The past couple of days I started to feel like it was way too much because like, I wanna do other things.

I understand the desire to go way ahead (I've been doing it too), but there's something to be said for taking a break (whether that's no studying or lighter studying) and spreading things out. Like I decided to take some time off from everything except for Zanki. When I pick back up at the start of M2 it'll be pedal to the metal again.
 
Yep mostly towards the end when reviews piled up, some days with 800+ reviews. That anki time is time that you are studying tho and so much of the actual exam is straight recall that I believe anki is priceless. All of my friends who did anki religiously, kept up with reviews, and matured a majority of the deck scored 250+ without exception but thats n=6 or so.
I also know a bunch of 250+ scorers and all but two loved anki too. They'd told me their total reviews before (crazy numbers like 200-300k) but I figured they must be blowing through the cards really fast. Didn't realize it eats half your day for most of MS2.

Starting to make more sense to me why my classmates were so willing to ignore group sessions to anki instead. Participating in the normal preclinical day and then having 4+ hours of rote memory studying when you get home would be soul crushing.
 
Master Zanki sketchy micro and the pharm up until now. if you find anki is your thing, start a schedule have completed all the cards for your previous blocks in M1 by the start of M2 or by the end of third semester.


4 hours/day a year out is pretty intense. I started Zanki January of first year and just kept up with reviews and added sketchy micro from first semester. This was usually done by 9 am every day and that’s all I did.

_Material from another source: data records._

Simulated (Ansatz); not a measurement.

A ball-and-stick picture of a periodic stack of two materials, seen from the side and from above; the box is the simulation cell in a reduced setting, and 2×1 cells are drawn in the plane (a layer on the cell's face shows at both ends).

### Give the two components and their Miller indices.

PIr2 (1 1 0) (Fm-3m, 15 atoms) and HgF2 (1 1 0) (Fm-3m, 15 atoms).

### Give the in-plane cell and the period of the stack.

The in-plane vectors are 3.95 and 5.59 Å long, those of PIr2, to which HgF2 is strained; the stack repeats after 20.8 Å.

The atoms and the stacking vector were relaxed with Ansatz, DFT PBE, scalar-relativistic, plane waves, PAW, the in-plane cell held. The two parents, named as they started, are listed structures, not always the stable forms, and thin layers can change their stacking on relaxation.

There’s no point in going through all of pathoma, first aid, and an entire qbank before M2 starts. That’s insane even by sdn standards.
It really depends on when you start, your pace, and your settings. If you start during early M1 at a slower pace (like 50 news/day) and optimize your settings, you can spend 2-3 hours (or even less) the majority of the time, I believe.

I kept it up until 2 weeks before step and was well over 1000 cards most days toward the end. Had a couple 2000+ days. But I also made cards out of acls ekg patterns, and everything in Boards and Beyond and uworld that wasn’t in Zanki so that might have contributed some to it.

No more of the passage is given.